Graph of Propane Pressure vs Temp

Propane pressure vs temperature curve.  Data source

A Typical Vessel Design:

A sample vessel was designed with a minimum wall thickness to just pass 250psi service. The material category was changed from Curve A to B to C to D. As the pressure was reduced the minimum allowed temperature reduced depending on the material curve used. A crude generalization is that Curve A represents coarse grained materials with poor low temperature impact (toughness) properties. Curve D materials have the best properties obtained through methods like normalization or quench and tempering. Curve B and C are intermediate materials. This applies only to carbon and low alloy steels. The list of materials and their curve is found in Fig UCS-66. Through application of ASME rules built into all commercial code calculators, the curves below were generated:

Graph of Material P-T Ratings

Sample vessel P-T ratings for four different curves of steel used in pressure vessel design

In this case, all material curve variants for this sample vessel have pressure ratings above the propane PT curve, so all could be used safely, but Curve A in this case could not reach -50°F. The Curve A material can be seen to have the poorest pressure rating at low temperature, and the Curve D the best. When a vessel is designed for new construction it is possible to combine the selection of material with the appropriate testing to obtain MDMT of -50°F, even at full pressure. However, for this sample vessel, no material combination provides a full pressure rating at -50°F.
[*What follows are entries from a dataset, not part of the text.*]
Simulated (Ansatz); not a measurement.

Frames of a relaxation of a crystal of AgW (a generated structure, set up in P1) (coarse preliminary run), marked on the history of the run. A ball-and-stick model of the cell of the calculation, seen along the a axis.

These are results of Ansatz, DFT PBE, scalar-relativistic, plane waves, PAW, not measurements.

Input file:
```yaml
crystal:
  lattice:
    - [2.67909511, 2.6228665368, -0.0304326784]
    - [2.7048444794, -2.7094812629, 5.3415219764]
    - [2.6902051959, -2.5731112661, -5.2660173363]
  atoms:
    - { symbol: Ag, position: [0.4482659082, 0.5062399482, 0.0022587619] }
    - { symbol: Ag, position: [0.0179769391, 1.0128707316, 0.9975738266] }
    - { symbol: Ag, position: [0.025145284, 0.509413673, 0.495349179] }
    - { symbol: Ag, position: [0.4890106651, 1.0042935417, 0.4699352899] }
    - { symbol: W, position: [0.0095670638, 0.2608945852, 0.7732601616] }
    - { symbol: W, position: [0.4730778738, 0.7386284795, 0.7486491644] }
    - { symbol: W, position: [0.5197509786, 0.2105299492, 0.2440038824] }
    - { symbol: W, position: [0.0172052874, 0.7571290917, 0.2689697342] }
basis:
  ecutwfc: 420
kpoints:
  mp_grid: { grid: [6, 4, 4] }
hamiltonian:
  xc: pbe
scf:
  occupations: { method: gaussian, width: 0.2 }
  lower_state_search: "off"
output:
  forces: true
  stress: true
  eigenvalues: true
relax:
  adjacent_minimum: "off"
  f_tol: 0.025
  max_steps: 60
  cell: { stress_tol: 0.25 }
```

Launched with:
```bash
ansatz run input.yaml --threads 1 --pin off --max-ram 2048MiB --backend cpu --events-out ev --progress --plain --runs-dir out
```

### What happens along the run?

Continuing this sample assuming Curve B material: ASME has additional rules like UG-20(f) that allow higher pressures to be used for some materials down to -20°F service. With UG-20(f) applied, the Material pressure temperature curve for a Curve-B vessel now looks like:

Curve B - Selected Dual Rating

Just looking at curve B material

The design has been dual rated: 250 psig at down to -20°F and 115 psig for down to -50°F. This is recorded according to the rules of UG-116(a(5) footnote 37 which does not restrict the number of minimum temperature pressure combinations used. One full calculation set is required for each P-T combination. Two full calculation sets are required for this vessel: the first is calculated at a pressure of 250 psig and shows a minimum temperature of -20°F; The second is calculated at 115 psig and shows a minimum temperature of -20°F.

As an alternative to using these curves, it is possible to impact test materials and welds. See the comment from ABSA at the end of this article. In general it does not pay to be optimistic about coarse grained materials and welds passing impact tests prior to seeing the actual test results.

More on SA-212 material:

Source: www.krrao.com, removed from web site

ASTM SA-212-39 (S-55) was put into Section II in the 1940 edition of the Code. There were two grades in S-55: A and B, each with two different minimum tensile strength requirements controlled by carbon content.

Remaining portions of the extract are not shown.